God on a Woman’s Terms

For most of us, the word “sacred” conjures some thought of God.

Perhaps you associate this with a positive set of adjectives, ideas, beliefs, experiences, and memories.

Perhaps not.

  • Perhaps your experience or understanding of God is one you’ve worked hard to redefine and redeem (on your own terms).
  • Perhaps you’ve walked away from all you were taught and have chosen to not reconstruct anything in its place.
  • Perhaps you’ve never learned of God in any formal way, but have always known that some greater power or force or energy existed; you just knew, no one had to tell you.
  • Perhaps you’ve known God by another name, by many names.

Whichever “perhaps” is yours or combination thereof, we can agree that it’s a complicated word, a complicated concept, and highly diverse.

As I grew up, in the way that I grew up, a diversity of understanding or experience was suspect. There was only one God and only one way in which “He” was to be understood and all others were misguided, at best, dangerous, at worst. We could only hope and pray that any who followed anything (or anyone) other would someday find their way to the truth.

As I grew up, my understanding of God changed. It continues to – for which I am profoundly grateful. The sacred (on my terms) is hardly static, but ever-evolving, ever-shifting, ever-growing, ever-transforming itself…and me.

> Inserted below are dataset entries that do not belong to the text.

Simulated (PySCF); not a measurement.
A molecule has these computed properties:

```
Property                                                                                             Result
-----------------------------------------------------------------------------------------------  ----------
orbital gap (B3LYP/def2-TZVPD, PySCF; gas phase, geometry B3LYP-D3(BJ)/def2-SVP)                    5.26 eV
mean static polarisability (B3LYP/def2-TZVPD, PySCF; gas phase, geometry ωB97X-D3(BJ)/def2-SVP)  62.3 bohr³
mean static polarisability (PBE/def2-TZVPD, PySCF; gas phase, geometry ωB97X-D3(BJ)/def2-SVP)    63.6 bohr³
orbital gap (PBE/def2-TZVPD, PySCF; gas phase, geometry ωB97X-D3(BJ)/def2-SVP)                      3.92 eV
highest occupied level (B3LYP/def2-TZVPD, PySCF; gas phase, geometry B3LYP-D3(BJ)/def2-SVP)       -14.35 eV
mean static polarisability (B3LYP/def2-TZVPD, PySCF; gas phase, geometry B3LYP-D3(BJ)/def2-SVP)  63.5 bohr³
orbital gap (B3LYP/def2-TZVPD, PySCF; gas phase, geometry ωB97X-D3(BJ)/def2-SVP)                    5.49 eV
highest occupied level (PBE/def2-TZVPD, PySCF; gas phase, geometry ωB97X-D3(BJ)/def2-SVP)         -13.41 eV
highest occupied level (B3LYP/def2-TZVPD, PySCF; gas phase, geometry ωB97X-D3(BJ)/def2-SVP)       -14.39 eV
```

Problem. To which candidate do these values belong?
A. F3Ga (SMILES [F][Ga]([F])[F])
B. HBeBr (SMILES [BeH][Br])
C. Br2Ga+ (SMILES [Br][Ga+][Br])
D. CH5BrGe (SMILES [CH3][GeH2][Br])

  • My grown-up understanding of God allows, welcomes, and encourages a diversity of experience, naming, theology, and expression.
  • My grown up understanding of God recognizes that any attempt to define the Divine is mere folly and in and of itself delimits the very God I might try to comprehend.
  • My grown-up understanding of God encourages any form and comprehension of such because it realizes that if God is real, if God exists, if God actually is, then God’s very self is quite capable of managing a myriad of forms, thank you very much, and hardly needs my opinion or dogmatic stance.
  • My grown up understanding of God has let go of a Deity that deals in judgment, retribution, or shame.
  • My grown-up understanding of God realizes increasingly that God cannot be understood at all, only experienced, trusted, believed in, doubted, denied, and sometimes all of the above simultaneously!
  • And my grown-up understanding of God doesn’t have to be anything like yours.

I ran a quick search on Amazon in the “books” category with the word God. 481,502 entries exist – which is just the tip of the iceberg, given that the number is merely reflective of those with “God” in the title. I point this out because what I have articulated above is hardly exhaustive, hardly conclusive, hardly anything at all in the context of the Divine. As it should be.

Defining God is a paradox.

Any God worth believing in far-exceeds definition. So I prefer to remain confused, lost in mystery, ever-asking questions, pushing boundaries, risking sacrilege (which I don’t actually worry about at all), being dangerous (which I am completely fine with), and leaning- leaning-leaning into my desire.

Because the God I want to believe in is the God who believes in me. And when I encounter that God, I have come full circle – back to the myself which, if you’ve been following along, is the sacred.

Believe me: your experience and expression of the sacred on your own terms will be profoundly enhanced and exponentially more expansive when you decide for you what, how, and even who the Divine is – and isn’t.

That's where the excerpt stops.